In an interview with Justice Info Gambia’s Justice minister Dawda Jallow said his government has the political will to deliver justice for past crimes. No clear strategy has been explained yet and some victims doubt the government’s will to implement the Truth Commission’s recommendations. But it will “likely be a hybrid court”, the Minister says.
In the leadup to Gambia’s presidential elections last year, sitting president Adama Barrow chose to build a political alliance with the party of former authoritarian leader Yahya Jammeh. He got the support of part of Jammeh’s APRC party though he lost Jammeh’s blessings who continued to campaign against him from his exile in Equatorial Guinea. But people who have been staunch supporters of Jammeh now hold top positions in Barrow’s National People’s Party and government structures.

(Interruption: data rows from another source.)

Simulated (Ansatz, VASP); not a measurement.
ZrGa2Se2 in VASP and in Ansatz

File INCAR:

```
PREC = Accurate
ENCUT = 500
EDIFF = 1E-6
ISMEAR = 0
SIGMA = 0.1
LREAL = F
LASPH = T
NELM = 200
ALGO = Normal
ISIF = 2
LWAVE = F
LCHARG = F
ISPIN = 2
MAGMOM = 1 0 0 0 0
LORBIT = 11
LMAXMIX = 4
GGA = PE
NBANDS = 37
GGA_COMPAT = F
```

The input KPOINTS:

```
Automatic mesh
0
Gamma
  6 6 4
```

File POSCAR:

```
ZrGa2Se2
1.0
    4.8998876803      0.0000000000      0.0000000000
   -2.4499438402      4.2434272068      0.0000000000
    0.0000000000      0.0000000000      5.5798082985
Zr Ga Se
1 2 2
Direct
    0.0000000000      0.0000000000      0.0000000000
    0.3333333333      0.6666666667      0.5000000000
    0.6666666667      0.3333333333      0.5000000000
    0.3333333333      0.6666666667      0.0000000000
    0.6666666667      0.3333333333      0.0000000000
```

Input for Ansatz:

This caused strains in his government’s relations with the victims of Jammeh’s rule (1994-2017), when grave violations of human rights, including murders, extrajudicial executions, torture and rape occurred, according to the final report of the Truth, Reconciliation and Reparations Commission (TRRC) which was released in December 2021. “The person they set up an alliance with, Fabakary Tombong Jatta [the APRC leader who is now president of the National Assembly], came out to protest against the TRRC,” warned Fatoumatta Sandeng, the daughter of Ebrima Solo Sandeng – a political activist who was tortured to death in the custody of the National Intelligence Agency in April 2016. “There is a lot of inconsistency there. At that point, we thought the TRRC was just set up to tick the boxes.”
Last month, the government released its White paper on its implementation plan of the TRRC recommendations. It assured it was committed to bring to book Jammeh and a few dozens members of the former regime. This allows victims to “hold the government to its words”, said Sandeng. But even then, some of them still seem to have their doubts about Barrow’s commitment.
No visible plan or timeline yet
“We expected a White paper that will give us timelines, implementation plans, and what is going to be done,” said Sandeng, worried about the lack of apparent prosecution strategy.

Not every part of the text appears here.